Logs will appear no matter what, at some point in the line of reasoning. They are only held back until differentiating in this approach. I think the expression for the derivative of logn/n was much nicer to grapple with.
Seeing as we're in the integer world, I'm not sure logs need to show up ever, there's probably a proof path around unique prime factorisations. E.g. it's more or less immediately obvious that n and m would need to share the same prime factors in the same ratios.
The key thing you need is that for n >= 3 the sequence of (n^1/n) is decreasing. You can get that pretty easily without logs.
Look at two consecutive terms: n^(1/n) and (n+1)^[1/(n+1)]. The ratio of the first to the second -- we want to prove that this is >1 -- is n^(1/n) / (n+1)^[1/(n+1)]. This is bigger than 1 iff its n(n+1)th power is; that is, iff n^(n+1) / (n+1)^n > 1. We can write this as n (n/(n+1))^n; so what we need is that (n/(n+1))^n > 1/n.
(Handwavily: we know that the LHS is about 1/e, so for n>=3 this should be good. But we want a proof and we're trying to do it without nontrivial analytic machinery.)
Actually, I prefer to write this as ((n+1)/n)^n < n, or (1+1/n)^n < n. Expand this with the binomial theorem: we get sum {0<=k<=n} of (n choose k) n^-k. And we have (n choose k) = n(n-1)...(n-k+1) / k! < n^k/k! so this is strictly less than sum {0<=k<=n} of 1/k!. And for k>0 we easily have k! >= 2^(k-1) so this sum is no bigger than 1 + 1 + 1/2 + 1/4 + 1/8 + etc. = 3.
So, the function on integers n -> n^1/n is decreasing for n >= 3. Now the proof goes through as before.
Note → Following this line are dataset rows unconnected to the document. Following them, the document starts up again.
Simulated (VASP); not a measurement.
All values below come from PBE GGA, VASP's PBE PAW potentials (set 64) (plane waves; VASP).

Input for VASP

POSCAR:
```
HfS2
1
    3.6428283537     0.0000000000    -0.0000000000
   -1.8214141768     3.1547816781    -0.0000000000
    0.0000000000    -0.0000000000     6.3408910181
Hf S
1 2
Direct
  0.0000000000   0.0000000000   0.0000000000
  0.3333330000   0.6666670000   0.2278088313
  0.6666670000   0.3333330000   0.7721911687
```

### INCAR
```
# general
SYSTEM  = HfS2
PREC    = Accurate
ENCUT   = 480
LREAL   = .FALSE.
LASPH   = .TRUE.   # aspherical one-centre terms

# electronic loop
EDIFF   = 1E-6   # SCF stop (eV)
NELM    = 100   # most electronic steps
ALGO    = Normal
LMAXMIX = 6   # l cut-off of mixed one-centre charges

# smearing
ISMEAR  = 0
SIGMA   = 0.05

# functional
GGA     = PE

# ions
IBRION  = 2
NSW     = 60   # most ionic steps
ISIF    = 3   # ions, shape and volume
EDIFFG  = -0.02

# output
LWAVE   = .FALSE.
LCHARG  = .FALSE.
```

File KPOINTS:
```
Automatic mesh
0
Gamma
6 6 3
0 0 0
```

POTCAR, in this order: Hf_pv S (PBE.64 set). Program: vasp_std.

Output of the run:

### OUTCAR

(Maybe there's a more thoroughly number-theory-ish way to do it by looking at prime factorizations, but when I try it that way it always seems to end up rather a mess.)
[EDITED to add:] But elsewhere in the discussion users bustermellotron and diffeomorphism give (very similar) neat number-theory-ish proofs, either of which is definitely a better proof than the one using the calculations above.
This back-and-forth makes me wonder, is it possible to write proofs about proofs? e.g., you cannot prove this result without logarithms or there must exist a proof that involves prime factors?
I suppose at least some proofs vaguely like that are possible because Gödel's incompleteness theorem is one, although I suspect that that same theorem puts some constraints on these "metaproofs."
Agreed! I'm realizing that my comment came across as negative, but I did appreciate seeing a second path to the same place. I also agree that the expression x^(1/x) feels like a more natural place to start.
You often see this I think, in "pretty" proofs compared with the more direct approach. A clever early step or some bit of startling insight.
pdpi|2 years ago
gjm11|2 years ago
Look at two consecutive terms: n^(1/n) and (n+1)^[1/(n+1)]. The ratio of the first to the second -- we want to prove that this is >1 -- is n^(1/n) / (n+1)^[1/(n+1)]. This is bigger than 1 iff its n(n+1)th power is; that is, iff n^(n+1) / (n+1)^n > 1. We can write this as n (n/(n+1))^n; so what we need is that (n/(n+1))^n > 1/n.
(Handwavily: we know that the LHS is about 1/e, so for n>=3 this should be good. But we want a proof and we're trying to do it without nontrivial analytic machinery.)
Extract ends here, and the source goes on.